Friday, June 26, 2009

Reflections Part II - The Dorm

Yesterday morning, I was sitting in my bed reading the news when one of the cleaning women opened the door and looked around.
“When do you leave? And what is all this mess?!?”
I hadn’t realized that where I put my clothes (in this instance, on my former roommates’ now-vacated beds) was any of her concern, but that shows how much I know.
“Umm sorry….I’m leaving on Saturday and am in the middle of packing.”
“Well, clean this up. Two new girls are coming and I need somewhere to put their sheets.”

And thus ends my long relationship with the obshezhitiye (общежитие). Let me explain: when I first arrived here at the end of January, I discovered that I was not only living in the same building as I had when I was 9, but on a floor I had lived on previously. As I remarked to my brother, yes, it was weird living here again. Especially when I came home drunk. I somehow felt that the innocence of my childhood memories had been tainted by all the «grown up» things I did here now: drinking, cooking for myself, getting yelled at (rather than adored) by babushki….

But now those memories of my 9-year old self shouting to my brother to «HOLD ON» while, in our shared room (now Tess and Radhika's room), I tried deodorant for the first time; of watching spokoini nochi/спокойной ночи (good night) before bedtime in the room I shared with Elise and Grace; of painting my nails in that very room with a Dartmouth student I had especially looked up to — those memories now dim in comparison to my new memories.

I remember our first night in the dorm, when my roommates and I made big plans to set up our room and cook our first meal together after, of course, a quick nap. That nap turned into an 11-hour coma-like sleep. We soon discovered that pretending to nap was the best way to avoid people we didn't want to talk to, so for the first couple of weeks it seemed that all we did was sleep. We then so adjusted to living together that if one of us decided to take a nap, another person would get sleepy and follow suit, while the third tried to hold out as long as possible but finally gave into the temptation.

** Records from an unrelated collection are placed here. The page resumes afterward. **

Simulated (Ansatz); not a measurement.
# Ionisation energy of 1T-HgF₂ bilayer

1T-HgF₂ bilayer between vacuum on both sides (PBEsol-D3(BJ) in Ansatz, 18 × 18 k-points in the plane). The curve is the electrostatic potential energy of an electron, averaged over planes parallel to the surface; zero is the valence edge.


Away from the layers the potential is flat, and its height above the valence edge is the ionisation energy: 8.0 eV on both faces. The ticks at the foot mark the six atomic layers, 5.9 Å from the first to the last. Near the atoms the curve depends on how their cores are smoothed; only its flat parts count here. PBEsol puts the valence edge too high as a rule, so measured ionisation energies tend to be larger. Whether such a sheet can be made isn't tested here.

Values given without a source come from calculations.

I had worried that living alone for a week would taint these memories as they had tainted my earlier ones. Instead, while those 4 months living with Grace and Elise feel more like a dream than reality — detailed, life-life, yet upon consideration not quite believable — it would be natural for me to come home after work to find them waiting, ready to tell me the latest Suite Drama.

All the same, I am ready to leave the общежитие: the Bard-Smolny chapter of my life has ended, while the American living in St. Petersburg one continues. I am ready to leave behind those memories, ready to put them in a distant corner of my mind and to focus on what's next.

So, Jay, to answer your question more fully: yes, it's weird being back in the dorm. But it's somehow fitting. This has been the site of significant periods in my life; it is where I have grown up, first as a child too young to remember, then as a 9-year old, and finally at 21.